Sunday 20 October 2019

Workforce



Bred by Juddmonte Farms, owned by Prince Khalid Abdullah and trained by Sir Michael Stoute, Workforce was a bay colt by 2,000 Guineas winner King’s Best, famous for winning the Derby and the Prix de l’Arc de Triomphe in 2010. In fact, Workforce won just four of his nine races between 2009 and 2011, but his two successes at the highest level contributed to total career earnings of over £3.2 million and were sufficient for him to be named Cartier Three-Year-Old Colt in 2010.

Having won his maiden at Goodwood in September, 2009, with consummate ease, Workforce was beaten 3 lengths by subsequent Irish Derby winner Cape Blanco in the Dante Stakes at York on his reappearance the following May, although his cause wasn’t helped by the bit slipping through his mouth in the closing stages. In any case, he was sent off 6/1 joint second favourite for the Derby at Epsom three weeks later and, having collared pacemaker At First Sight with over a furlong to run, drew away to win by 7 lengths. In so doing, he broke the track record set by Lammtarra 15 years earlier.

The King George VI And Queen Elizabeth Stakes at Ascot in July was his next target but, despite starting 8/11 favourite against the older horses, he ran the proverbial ‘stinker’, trailing in fifth of six, beaten 16¾ lengths, behind the 4-year-old Harbinger, also trained by Sir Michael Stoute. Sir Michael said afterwards, “I didn’t know which was the better horse. I’ve never pitted them together. It was just a question of which horse had progressed the most since his last run.”

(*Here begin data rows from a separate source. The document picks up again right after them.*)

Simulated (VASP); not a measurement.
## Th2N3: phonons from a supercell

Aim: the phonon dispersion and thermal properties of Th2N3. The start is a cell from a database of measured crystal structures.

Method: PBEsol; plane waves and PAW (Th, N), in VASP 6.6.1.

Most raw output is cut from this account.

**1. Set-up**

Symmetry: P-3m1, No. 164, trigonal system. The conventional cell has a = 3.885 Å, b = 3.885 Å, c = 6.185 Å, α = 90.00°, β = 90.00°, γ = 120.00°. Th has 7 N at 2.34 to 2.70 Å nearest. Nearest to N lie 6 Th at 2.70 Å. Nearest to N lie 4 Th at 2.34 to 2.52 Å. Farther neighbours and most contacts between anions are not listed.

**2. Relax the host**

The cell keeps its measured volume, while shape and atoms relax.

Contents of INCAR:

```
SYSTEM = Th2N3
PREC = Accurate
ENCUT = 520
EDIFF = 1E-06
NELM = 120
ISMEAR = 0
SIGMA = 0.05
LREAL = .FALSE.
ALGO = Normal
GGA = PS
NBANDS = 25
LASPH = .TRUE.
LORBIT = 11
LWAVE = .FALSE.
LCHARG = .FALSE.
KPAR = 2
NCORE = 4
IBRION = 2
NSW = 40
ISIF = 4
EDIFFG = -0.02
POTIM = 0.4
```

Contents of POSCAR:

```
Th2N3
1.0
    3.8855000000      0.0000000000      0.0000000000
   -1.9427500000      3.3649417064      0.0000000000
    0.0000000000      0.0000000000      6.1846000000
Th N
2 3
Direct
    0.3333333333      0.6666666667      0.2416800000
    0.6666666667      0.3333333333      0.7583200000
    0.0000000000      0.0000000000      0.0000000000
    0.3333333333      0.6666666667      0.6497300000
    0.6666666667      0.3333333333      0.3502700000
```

Workforce wasn’t seen again until the Prix de l’Arc de Triomphe at Longchamp in October where, in a rough race that saw the eventual seventh, Planteur, disqualified for causing interference, he ran on strongly to beat Japanese challenger Nakayama Festa by a head. In so doing, he gave Sir Michael Stoute his first winner of the race. Stoute said, “I'm thrilled to have won it with this horse, especially after he was so brilliant in the Derby and inexplicably disappointing in the King George.”